From what I understand, the formation of ice and ridges are very complex and difficult to model. How constructions of many hundreds of turbines—present-day plans include more than 600 wind turbines for the Bay of Bothnia [5]—will affect the ice formation is not yet known. Two scenarios seem obvious: The ice floes or thin newly formed sea ice, propelled by the wind and current, will continue to drift past the turbine foundations which will act as icebreakers and open up channels in the ice. On the leeward side of the turbine foundation, new patterns of ice formations will appear, forming ridges or ice channels. Different interference patterns may also form. There is no research on this yet, to my knowledge. When freezing continues, the ice sheet will grow thicker and, at one point, it may be too thick for the turbine foundations to break. Then, we come to the other likely scenario.
At some point, the ice will become so strong that the prevailing wind or current can no longer exceed the force needed for the turbine foundation to keep breaking the ice. The whole ice sheet might then become fixed, “nailed” in position by the turbine foundations, and may resemble fast ice.
Or, it may be a combination of these two scenarios depending on sea and air temperature, along with wind and current direction and speed.
In the first case it is possible that the creation of many more ice channels may increase the formation of ice ridges, making the ship channels between the wind farms more difficult to negotiate. But, it may also be possible that, as in the second scenario, a fast ice sheet, held in place by the wind turbines, may cause a more stable situation and keep negotiable ice channels in place for longer periods of time, thus facilitating ice navigation.
The leads of open water which today are formed along the Swedish or Finnish coasts on the windward side, depending on the wind direction, may cease to exist in the same way if the ice sheet becomes fixed by the wind farms.

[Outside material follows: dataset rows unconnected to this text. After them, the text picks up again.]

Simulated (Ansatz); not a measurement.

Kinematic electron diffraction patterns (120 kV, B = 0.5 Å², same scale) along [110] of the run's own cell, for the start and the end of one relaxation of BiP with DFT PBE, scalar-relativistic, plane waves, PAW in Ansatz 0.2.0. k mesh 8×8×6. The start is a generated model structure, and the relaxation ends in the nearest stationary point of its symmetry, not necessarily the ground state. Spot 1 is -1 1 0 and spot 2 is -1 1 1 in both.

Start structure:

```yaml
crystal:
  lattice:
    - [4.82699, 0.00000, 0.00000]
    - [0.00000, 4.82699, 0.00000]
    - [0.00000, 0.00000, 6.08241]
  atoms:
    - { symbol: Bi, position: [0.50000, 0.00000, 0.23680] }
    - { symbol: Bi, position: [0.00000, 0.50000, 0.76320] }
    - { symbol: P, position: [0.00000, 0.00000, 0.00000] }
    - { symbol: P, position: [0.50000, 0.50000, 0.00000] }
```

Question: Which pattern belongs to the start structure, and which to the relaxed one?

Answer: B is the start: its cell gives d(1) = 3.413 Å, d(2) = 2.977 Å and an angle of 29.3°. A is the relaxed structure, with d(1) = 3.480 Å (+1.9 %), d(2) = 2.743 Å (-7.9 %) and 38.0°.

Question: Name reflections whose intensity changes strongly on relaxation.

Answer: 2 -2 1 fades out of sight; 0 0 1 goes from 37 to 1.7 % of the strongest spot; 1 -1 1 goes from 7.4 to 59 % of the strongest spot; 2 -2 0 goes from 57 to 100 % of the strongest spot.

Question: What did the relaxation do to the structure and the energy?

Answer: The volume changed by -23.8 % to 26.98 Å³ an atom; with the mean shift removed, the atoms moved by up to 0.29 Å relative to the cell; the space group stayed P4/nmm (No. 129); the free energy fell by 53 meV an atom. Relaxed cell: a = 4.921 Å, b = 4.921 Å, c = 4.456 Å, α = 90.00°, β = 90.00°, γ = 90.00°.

4. e-Navigation and Route Exchange for Ship Traffic in Wind Farms

In the ACCSEAS project (2013–2015), we saw plans for offshore wind farms appear in the English Channel, much to the surprise of the shipping community. In Figure 8, on the left, is an image from an article published 2013 in the ACCSEAS project [16]. At that time, very few wind turbines were yet built; but, the plans were amazing.
In Figure 8, on the right, the present situation off the Belgian and Dutch coast today is depicted. We see the Belgian Belwind wind farm, and the Dutch Borssele farm.
With a standard safety zone around each wind turbine of 500 m and each turbine in a grid 1000 m apart, an offshore wind farm creates a completely closed NoGo zone for ships (the green areas in Figure 8, right). Instead, shipping is confined to street-like conditions in corridors of varying widths in between the wind farm areas. This is good enough for normal weather, but what happens when extreme weather forces ships to head into wind and waves from whatever direction? Most likely, traffic will need to be organized and coordinated in such a way that “traffic lights” at each junction will not be necessary.
Is it possible that the situation in the Bay of Bothnia might end up like the sketch in Figure 9? Where the white areas are traffic-separated shipping routes and the blue areas are NoGo areas for wind power or fish farming? In such a street-like traffic environment, ship traffic must be coordinated to a much higher degree that before. And what happens during winter conditions? How will the wind farms affect winter traffic? Some tools are already available today in the form of route exchange, investigated in projects previously mentioned here, and presently in the STM and the Balt Safe projects.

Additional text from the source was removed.